The Guarani and the Iguaçu National Park

An Environmental History

by | Mar 29, 2015

The Iguazu/Iguaçu National Park spans the Argentine-Brazilian border, but the center of attention is the mighty Iguazu/Iguaçu Falls.

 

In September 2005, a group of 55 Guarani Indians occupied a forested section of the Iguaçu National Park in the state of Paraná in southern Brazil. You may recognize Iguaçu as a park and tourist destination on the Brazilian side of the famous Iguazu Falls. However, it also protects 400,000 acres of Atlantic forest, one of the last large continuous stretches of this endangered biome. The Guarani came from the overcrowded Ocoí reservation on the shores of the Itaipu reservoir, some twenty miles from the park where they lived. Chief Simão Tupã Vilialva said the group intended to use the occupation to pressure the Fundação Nacional do Índio (FUNAI), the Brazilian Agency for Indian Affairs, into solving their land shortage problem. Through the occupation of Brazil’s most visited national park, the Guarani demanded a solution for the dozens of families whose land was encroached by farmers and the Itaipu lake in the 570-acre Ocoí reservation.
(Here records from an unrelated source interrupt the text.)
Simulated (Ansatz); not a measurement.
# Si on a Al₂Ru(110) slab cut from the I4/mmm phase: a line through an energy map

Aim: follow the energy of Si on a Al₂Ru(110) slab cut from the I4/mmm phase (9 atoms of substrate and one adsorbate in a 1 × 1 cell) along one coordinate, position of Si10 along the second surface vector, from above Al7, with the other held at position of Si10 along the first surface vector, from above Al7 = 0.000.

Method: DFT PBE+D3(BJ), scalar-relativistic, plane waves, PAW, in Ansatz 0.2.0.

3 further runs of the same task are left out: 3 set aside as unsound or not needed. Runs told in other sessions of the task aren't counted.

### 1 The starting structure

The Guarani remained in the Iguaçu National Park for eighty days, only agreeing to leave after being promised by FUNAI officials to be taken to Guarapuava, headquarters for the FUNAI office for Western Paraná. They wanted a face-to-face meeting with FUNAI officials to present their demands for new land. FUNAI brought in a bus to transport the Guarani, but instead of heading to Guarapuava, the driver took them to another reservation, Tekohá Añetete, in Diamante do Oeste. There, FUNAI officials planned to cram the 55 Guarani in an existing and already overcrowded reservation shared with other indigenous groups. Perceiving FUNAI’s deception, the group led by Vilialva was infuriated. As they were getting off the bus, a clash took place between the Guarani and state officials; a police officer was shot with a Guarani arrow. Eventually Itaipu Binacional, the company behind the hydroeletric dam, decided to intervene and acquired a new 600-acre area adjacent to the Tekohá Añetete reservation providing land for some of the Guarani families from Ocoí. 

A couple of hundred acres did little to assuage the chronic land shortage suffered by the Guarani at the Ocoí reservation. In October 2013 a new group of eight individuals once again occupied the Iguaçu National Park. By the end of May, the group had swelled to 25. The Guarani who entered Iguaçu claimed their people had inhabited those forests, the Ka’ Aguy Guasú (big woods), before the park’s creation in 1939. They argued they were not responsible for the transformation of nature into soy plantations, grazing fields, factories, roads and cities. Therefore, they should not be penalized by exclusion from the last continuous stretch of Atlantic forest in Western Paraná. They demanded that part of the national park be declared an indigenous reservation, thereby correcting what they saw as a historical wrong committed by the Brazilian state when it created a protected area that barred indigenous peoples from the forest. 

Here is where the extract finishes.